7.15. Using the Digital Signature Algorithm (DSA)

Problem

You want to perform public key-based digital signatures, and you have a requirement necessitating the use of DSA.

Solution

Use an existing cryptographic library’s implementation of DSA.

Discussion

DSA and Diffie-Hellman are both based on the same math problem. DSA only provides digital signatures; it does not do key agreement or general-purpose encryption. Unlike Diffie-Hellman, the construction is quite a bit more complex. For that reason, we recommend using an existing implementation. If you must implement it yourself, obtain the standard available from the NIST web site (http://www.nist.gov).

With DSA, the private key is used to sign arbitrary data. As is traditionally done with RSA signatures, the data is actually hashed before it’s signed. The DSA standard mandates the use of SHA1 as the hash function.
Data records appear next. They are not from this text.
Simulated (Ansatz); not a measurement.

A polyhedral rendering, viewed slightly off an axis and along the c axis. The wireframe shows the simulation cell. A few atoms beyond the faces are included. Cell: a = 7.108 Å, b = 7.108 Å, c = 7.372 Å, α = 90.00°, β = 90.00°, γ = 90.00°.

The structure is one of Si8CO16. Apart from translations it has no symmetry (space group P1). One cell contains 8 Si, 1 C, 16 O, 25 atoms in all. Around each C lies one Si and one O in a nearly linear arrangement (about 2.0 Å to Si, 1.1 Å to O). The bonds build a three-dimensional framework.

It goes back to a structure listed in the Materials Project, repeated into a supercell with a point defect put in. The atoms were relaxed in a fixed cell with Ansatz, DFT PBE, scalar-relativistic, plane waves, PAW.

Anyone who has the DSA public key corresponding to the key used to sign a piece of data can validate signatures. DSA signatures are most useful for authentication during key agreement and for non-repudiation. We discuss how to perform authentication during key agreement in Recipe 8.18, using Diffie-Hellman as the key agreement algorithm.

DSA requires three public parameters in addition to the public key: a very large prime number, p; a generator, g; and a prime number, q, which is a 160-bit prime factor of p - 1.[4] Unlike the generator in Diffie-Hellman, the DSA generator is not a small constant. Instead, it’s a computed value ...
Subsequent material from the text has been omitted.